Another extension for the future development for a diversity training to foster collective action intention could be to investigate its effects on injustice perceptions and efficacy beliefs, which are theorized as the other two predictors of collective action in addition to social identification (van Zomeren et al., 2008). For example, regarding injustice beliefs, based on literature showing that relative prototypicality is associated with a higher perceived legitimacy of social inequality (Reese et al., 2012), one could assume that a method reducing perceived relative prototypicality of one’s own country decreases perceived legitimacy of social inequality. This could lead to an increase in perceptions of injustice.

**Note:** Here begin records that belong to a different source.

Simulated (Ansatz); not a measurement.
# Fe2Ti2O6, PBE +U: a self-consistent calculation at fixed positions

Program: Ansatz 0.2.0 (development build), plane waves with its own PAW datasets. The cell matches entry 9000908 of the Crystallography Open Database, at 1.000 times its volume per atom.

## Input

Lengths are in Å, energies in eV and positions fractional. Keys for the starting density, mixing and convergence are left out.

Due to the very difficult data collection process and as fewer participants showed up than had previously registered, we had to collect data on several occasions. The control group consisted of participants from randomized control workshops and non-intervention samples. Consequently, the effect of the diversity training is contrasted against several different operationalizations of the control group.
Practical Implications
In addition to this discussion of theory and methodological limitations, we want to highlight that this study focused on (future) leaders’ responsibility for collective action concerning human rights issues. But even political leaders’ having established a new ambitious treaty in November 2015 does not necessarily affect the behavioral intentions of the general public. Consequently workshops like the one presented could be adapted to be included in broader education and training settings, so that potential change for supporting human rights issues is directed at a broader audience. Alternatively, based on psychological research, van der Linden, Maibach and Leiserowitz (2015) point out five policy recommendations that should increase public engagement: 1) emphasizing climate change as a present, local and personal risk; 2) delivering less abstract or numerical information but more experiential engagement; 3) promoting pro-environmental behavior within a community to establish group norms; 4) shifting policy conversation from potentially negative consequences in the future of not acting to positive benefits of immediate action in the present; and 5) focusing on intrinsic motivations. Our research could add with cautious first evidence a recommendation of increasing diversity beliefs for the superordinate category to affect collective action intention. These recommendations could be included in campaigns, aimed at fostering public awareness of a given issue. We hope this study encourages other researchers to adapt their knowledge to real-world applications regarding human rights.
Finally, we should mention the potential of the chosen research setting. A Google Scholar search yielded hardly any scientific peer-reviewed articles investigating Model United Nations as a research setting. Only a few articles investigated single MUN in spheres of educational relevance (McIntosh, 2001). The potential of this setting has therefore not yet been fully acknowledged. MUN could serve as an economic tool for investigating peace processes within negotiation settings. Furthermore, there is no systematic analysis and evaluation of the results of the MUN conferences – for example in terms of MUN conferences possibly informing real UN negotiators. Nevertheless it has to be stated that MUN conferences are only simulations by students or young academics aspiring to hold a position in international relations in the future. For this reason behavioural intentions, as shown in the simulations, may not transfer to real interactions in international negotiation settings.
Conclusion
This quasi-experimental study attempted to apply psychological research on intergroup relations and collective action intentions to the sphere of the United Nations. It provides evidence that a diversity workshop decreased ingroup projection compared to a control condition. Furthermore, the diversity workshop had an indirect effect on collective action intention mediated by perceived diversity and identification with the UN. This is the first study to investigate the effect of a diversity training workshop on perceived diversity, identification with the superordinate category, and collective action intention in an applied setting. Additionally, it is the first study combining Model United Nations with psychological theories of intergroup relations. As negotiation settings within the political areas have major implications for people around the world, methods for reducing biases in perception seem especially useful. With reference to the research questions posed in the introduction, based on our first evidence, one could cautiously assume that diversity perceptions and identification with a superordinate group influence and foster collective action intention. Policies simultaneously aiming at diversity and identity management could pave a fruitful avenue improving intergroup relations and collective action in general. Although the United Nations are already advocating a pro-diversity culture, this study supports the assumption that it should be integrated not only in public policies but also in leaders’ training and negotiation settings.